Top players looking to score bigger name films

TOKYO– Distributors from Japan have proved themselves to be some of the biggest players at international film markets.

This year, level of competition has been ratcheted up in Japan as the war chests have, or will, deepen for some of the country’s top players who are looking to score rights to bigger name films. Also there are more screens in the country for an audience that is willing to see a wide array of movies.

Two major players — Nippon Herald and Gaga Communications — are looking at going public, possibly this year, giving them an inflow of cash.

And everyone is looking for sleepers like “Dancer in the Dark” and the South Korean pic “Swiri” to score its top overseas box office in Japan.

Sellers beware. These are not the go-go days of the early ’90s when Japan was swimming in money, buying studios with abandon and financing numerous schlock projects. The Japanese competition is still heated, but the players are much more savvy.

Gaga started out aggressively in its acquisitions at last year’s AFM, and should not be losing any steam during this edition.

“We recognize more deeply the importance of having big titles in our lineup,” Gaga prexy-CEO Tetsu Fujimura says.
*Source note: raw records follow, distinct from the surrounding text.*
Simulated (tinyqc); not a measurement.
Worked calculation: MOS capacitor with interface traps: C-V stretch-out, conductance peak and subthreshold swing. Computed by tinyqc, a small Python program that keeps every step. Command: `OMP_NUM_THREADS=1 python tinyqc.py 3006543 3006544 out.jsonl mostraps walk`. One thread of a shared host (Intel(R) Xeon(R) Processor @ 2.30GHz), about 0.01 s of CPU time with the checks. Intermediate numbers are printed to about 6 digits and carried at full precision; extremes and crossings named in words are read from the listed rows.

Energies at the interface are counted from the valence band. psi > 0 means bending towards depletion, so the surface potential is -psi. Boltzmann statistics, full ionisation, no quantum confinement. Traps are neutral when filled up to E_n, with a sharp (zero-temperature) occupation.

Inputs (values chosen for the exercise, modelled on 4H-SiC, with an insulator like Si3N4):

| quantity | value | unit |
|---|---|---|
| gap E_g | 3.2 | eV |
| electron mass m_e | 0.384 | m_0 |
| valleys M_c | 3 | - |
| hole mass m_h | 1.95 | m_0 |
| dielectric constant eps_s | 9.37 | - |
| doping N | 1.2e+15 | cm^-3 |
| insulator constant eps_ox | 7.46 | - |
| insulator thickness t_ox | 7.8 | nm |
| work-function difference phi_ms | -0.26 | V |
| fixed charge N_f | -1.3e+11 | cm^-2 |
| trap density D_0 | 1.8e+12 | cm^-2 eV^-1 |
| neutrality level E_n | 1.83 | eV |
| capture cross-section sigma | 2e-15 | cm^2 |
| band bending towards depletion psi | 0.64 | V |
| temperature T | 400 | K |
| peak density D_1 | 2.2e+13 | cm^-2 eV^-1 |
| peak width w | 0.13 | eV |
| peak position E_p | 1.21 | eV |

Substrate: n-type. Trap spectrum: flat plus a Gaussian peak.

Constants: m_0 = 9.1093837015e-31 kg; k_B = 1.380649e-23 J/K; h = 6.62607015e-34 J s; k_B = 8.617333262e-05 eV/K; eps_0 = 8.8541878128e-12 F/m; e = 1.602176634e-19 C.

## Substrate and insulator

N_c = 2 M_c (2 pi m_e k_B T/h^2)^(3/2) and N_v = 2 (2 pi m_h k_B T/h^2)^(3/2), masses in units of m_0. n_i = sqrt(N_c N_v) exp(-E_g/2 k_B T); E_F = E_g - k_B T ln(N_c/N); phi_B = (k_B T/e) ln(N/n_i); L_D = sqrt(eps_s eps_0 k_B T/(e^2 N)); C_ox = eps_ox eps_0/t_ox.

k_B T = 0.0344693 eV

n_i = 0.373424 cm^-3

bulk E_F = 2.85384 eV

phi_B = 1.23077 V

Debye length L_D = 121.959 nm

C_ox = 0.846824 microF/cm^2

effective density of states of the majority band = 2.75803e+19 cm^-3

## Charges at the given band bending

As one acquisitions agent from multifaceted entertainment company Pony Canyon puts it: “The AFM is an important market for all of us.”

The increase in the number of screens in Japan, fueled by a rapid growth of multiplexes, has led to two noticeable changes in the marketplace that have increased competition among distributors: Blockbuster films can top the $100 million mark here, making Japan the only territory outside the U.S. that can send a movie over the blockbuster triple-digits level. Also, arthouse fare has been able to find a wider audience as Japan has emerged as a territory that can provide between 50% and 99% of the international box office receipts for a movie.

The top movie in Japan last year was “Mission: Impossible 2,” which took in 9.7 billion yen ($82.9 million). Some of the surprises for the year included “The Green Mile,” the No. 2 film of the year, which took in $55.3 million, just a little below its U.S. box office tally of $60.1 million. The Tom Hanks starrer was distributed by Gaga and Humax, a tandem that along with Toho-Towa was also able to score the biggest overseas payday for “End of Days,” taking in $26.9 million.

Distributor Asmik Ace scored the biggest overseas box office numbers in Japan for a couple of arthouse films. “The Legend of 1900” took in about $15 million and “Dancer,” which is still in theaters, could make it to over $20 million.

Other distribs have taken note of the big moves made by Gaga and Herald, and have tried new routes to get an edge in the more competitive screen scene.

Amuse Pictures teamed with Cine Quanon and found gold with South Korean films in Japan, such as saw “Swiri,” which took in a record of nearly $15 million in its Japan run. It will soon bring two other big Korean films to Japan “JSA” and “The Legend of Gingko,” and it has used the strong B.O. from its other films from the territory to help purchase some larger movies such as “Chicken Run.”

Japan’s movie market posted a 6.5% decline in box office receipts in 2000 even though the number of screens increased by over 10%.

Box office receipts for the world’s second-largest movie market totaled $1.45 billion in 2000 as multiplex building helped push the number of screens up by 303 to 2,524, the Motion Picture Assn. of Japan said in its annual survey.